Originally the solo project of Brendan Dyer, his relocation from Connecticut to Los Angeles saw the band expand to include collaborator Yarden Erez. After signing to Dangerbird Records, 2019 saw the band on tour with Swervedriver & DIIV, and in 2021 they released their acclaimed EP Wish Goes On.
To understand Eternal Ring, you have to go back to Dyer’s childhood. Learning guitar and drums from his uncle, a musician, from the age of ten, Dyer was one of the only young people in his rural Connecticut town interested in anything other than sports and other stereotypical markers of American life. Naturally, Dyer began to gravitate towards emo — the closest thing many teens have to outsider art — as an art form he could identify with, bands like Hawthorne Heights subconsciously laying the groundwork for the music he would make as an adult. “It probably only lasted a year or two that I was interested in that sort of thing, but now I feel like it’s become a thing in my life where it’s like, full circle,” he says. “When we were writing this album, and touring before writing this album, I was reconnecting with a lot of the music that I was listening to in my youth and realizing that there was a reason why I liked this music so much.”

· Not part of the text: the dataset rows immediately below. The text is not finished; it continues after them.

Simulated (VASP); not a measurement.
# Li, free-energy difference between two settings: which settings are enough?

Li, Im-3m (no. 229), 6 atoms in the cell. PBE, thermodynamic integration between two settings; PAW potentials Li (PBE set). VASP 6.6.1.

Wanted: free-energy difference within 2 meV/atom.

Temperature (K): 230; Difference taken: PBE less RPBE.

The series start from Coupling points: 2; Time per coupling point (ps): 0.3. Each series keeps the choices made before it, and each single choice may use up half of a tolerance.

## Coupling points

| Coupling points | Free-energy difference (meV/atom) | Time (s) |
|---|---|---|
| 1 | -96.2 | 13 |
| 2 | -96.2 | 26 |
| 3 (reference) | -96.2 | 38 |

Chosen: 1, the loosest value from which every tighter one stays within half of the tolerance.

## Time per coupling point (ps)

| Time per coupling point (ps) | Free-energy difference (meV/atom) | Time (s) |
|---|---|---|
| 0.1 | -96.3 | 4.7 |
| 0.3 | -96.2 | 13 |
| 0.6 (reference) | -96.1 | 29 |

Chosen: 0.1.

The Milly of Eternal Ring, though, is a vastly different project from the one Dyer began in his childhood bedroom. Where the band’s old songs were dazed and gorgeously laconic, Eternal Ring is muscular, punchy, almost alarmingly direct. You only need to hear album opener and debut single “Illuminate” to understand the change: slipping quickly from emo balladry into something heavy and intoxicatingly intense, it’s a clear marker that this is the work of a tighter, more dynamic Milly. There is no slack to these songs — even the nine-minute “Stuck In The Middle” is an impossibly taut endurance work, jumping from emotive build to gut-wrenching squall in a second.